Thursday, November 24, 2011 9:11 AM
Ecobank Transnational Inc. [ETI] notified the exchange that the operations of Oceanic Bank will be merged with that of Ecobank Nigeria Plc. Much in line with our expectation, find below salient point of the scheme of arrangement;
Ecobank Nigeria Plc will be delisted because ETI’s stake in Ecobank Nigeria will increase from 85% to 93% which will further shrink the bank’s free float below the regulatory requirement.
As a result, ETI is offering Ecobank Nigeria minority shareholders 1 ETI share for every 5.16 Ecobank Nigeria shares previously held.
Current trading in the shares of the two companies is unlikely to produce an arbitrage profit as the exchange ratio appears market based [2.13*5.16=10.99]. By implication, selling ECOBANK produces the approximate cash flow needed to take position in ETI. If transaction costs are factored in, the resulting cash inflow falls short of the required bid for ETI. Only if the current price of ECOBANK adjusts to equate the Price to book ratio of ETI that merger arbitrage opportunities lie.

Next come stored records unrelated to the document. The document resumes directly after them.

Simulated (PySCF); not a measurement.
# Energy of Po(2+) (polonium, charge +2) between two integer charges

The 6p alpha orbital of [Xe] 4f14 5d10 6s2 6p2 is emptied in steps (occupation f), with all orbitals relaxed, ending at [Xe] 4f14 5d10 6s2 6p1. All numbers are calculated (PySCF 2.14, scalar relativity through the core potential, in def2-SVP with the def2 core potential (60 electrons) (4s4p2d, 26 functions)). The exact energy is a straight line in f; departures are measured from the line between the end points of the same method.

Based on relative net asset valuation of the shares, Ecobank Nigeria’s shares are relatively underpriced [at 0.39x] compared to ETI’s shares [0.51x]. This transaction is therefore to the advantage of ETI who exchanges an ‘overpriced stock’ for an ‘underpriced stock’. Nonetheless, we are of the opinion that value lies in ETI on the basis of value accretion from both scale and scope economies considering its low price-to-earnings and price-to-book ratios.
This scheme of arrangement is still subject to shareholder and regulatory approval by Securities and Exchange Commission [SEC].